At Sliplane, we run managed Docker hosting. One of our core infrastructure needs is to run isolated, fast, repeatable Docker builds for customer deployments. Initially, we used Fly.io to power these builds. It worked, until it didn’t.
Here’s what broke, how we replaced it, and why our new setup is better.
When we started, we needed:
- Fully isolated VMs per build
- Fast boot times
- Persistent volumes for Docker layer caching
- Auto-suspend and resume behavior to save costs
Fly.io promised all of that:
- Firecracker under the hood
- Easy per-app VM isolation
- Wake-on-request semantics
- Persistent volumes that could auto scale to 500 GB
So we launched a dedicated Fly app per customer. Builds would trigger the app via HTTP, and Fly would spin up the VM. Caching worked. Boot times were decent. It felt clean.
What Broke (Repeatedly)
Once we had real usage:
- VMs failed to boot with “out of capacity” errors
- Suspended apps would not reliably wake
- Some VMs just died with no logs and no recovery
- We hit undocumented quotas like the maximum number of apps
Eventually, about 10 percent of all builds failed for reasons unrelated to customer code. We built retries, workarounds, and logging, but we could not fix Fly’s issues.
Why It Was Not a Fit
Fly is optimized for small, stateless web apps. Our builds are not:
- 16 to 32 GB RAM per VM
- Persistent volumes used across sessions
- Heavy reliance on suspend and resume
Fly’s internal resource management was not made for workloads like this. Even though they now pitch AI agent workloads that sound similar, our experience says to be cautious.
What About Just Buying This as a Service?
There are platforms that specialize in fast, isolated Docker builds, like Depot. For many teams, this is a great option.

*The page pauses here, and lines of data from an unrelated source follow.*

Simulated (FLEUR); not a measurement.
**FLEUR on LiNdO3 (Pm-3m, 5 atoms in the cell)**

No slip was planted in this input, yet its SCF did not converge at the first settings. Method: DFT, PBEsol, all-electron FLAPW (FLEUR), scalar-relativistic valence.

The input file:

But for us, it did not work.
Depot charges 4 cents per build minute and 20 cents per GB per month for storage. That is four to five times more than what we pay by running it ourselves. And our business model does not work with metered pricing.
- We charge customers per server, not per build
- If we paid Depot rates, we would lose money on build-heavy users
- Charging extra for build minutes would add friction and complexity
We want builds to feel free and our billing to be uncomplicated. That only works if we control the cost.
So we built it ourselves.
What We Run Now
We rebuilt everything on top of Firecracker, using bare metal hardware:
- Dedicated MicroVM per customer
- NVMe-backed volumes for fast I/O
- RAM and CPU overcommit at the hardware level
- Our own minimal orchestrator written in Go, about 4000 lines
We run a low number of concurrent builds, usually just a few per server. Builds are bursty by nature. They spike CPU for a short time, then wait on I/O. This makes them perfect for resource sharing. Even at peak load, our servers sit around 20 percent utilization. It is simple, predictable, and better than any autoscaler we have used.
Our orchestrator does only what we need:
- Boots Firecracker microVMs
- Mounts fast persistent volumes
- Schedules and manages builds
- Cleans up automatically after use
Because it is purpose-built, we skip everything we do not need. No service discovery. No pod networking. No long-running VMs. Just start the VM, run the build, and remove it.
Advantages and What We Gained
- No capacity errors, because we "own" the hardware (we rent bare metal servers but arent sharing it)
- No hidden limits, because we wrote the scheduler
- Faster builds, with better I/O and less cold start time
- Full observability
- Predictable runtime behavior
- No third-party surprises
- Lower cost per build, about 20-30 percent of what we paid on Fly
We gave up global networking and PaaS convenience in exchange for control and reliability. Our customers care more about builds working than about which edge location runs them.
Tradeoffs
What we lost:
- Global routing
- Built-in deployment tooling
- Zero-config infrastructure
Should You Do the Same?
Fly.io is a solid choice for:
- MVPs and side projects
- Small, ephemeral apps
- Stateless workloads
- Apps that need global routing
It might not work well for:
- CI or build systems
- Anything with large RAM or volume usage
- Infrastructure with state and tight performance constraints
Try Fly first. But benchmark it with real usage. Do not assume it will scale just because it feels easy at the beginning. Yes, this is entirely our fault for not testing harder upfront :D
Final Thoughts
We did not set out to replace Fly. It just stopped working for our needs.
So we built our own infrastructure on bare metal using Firecracker.
It was more work, but the result is simple. Our builds no longer fail unless the customer's code does.
Jonas Co-Founder, Sliplane.io
One note: we do run a competing service. But I still like parts of Fly and use it for other internal infrastructure. This post is just about one use case that did not work out, which is totally normal :)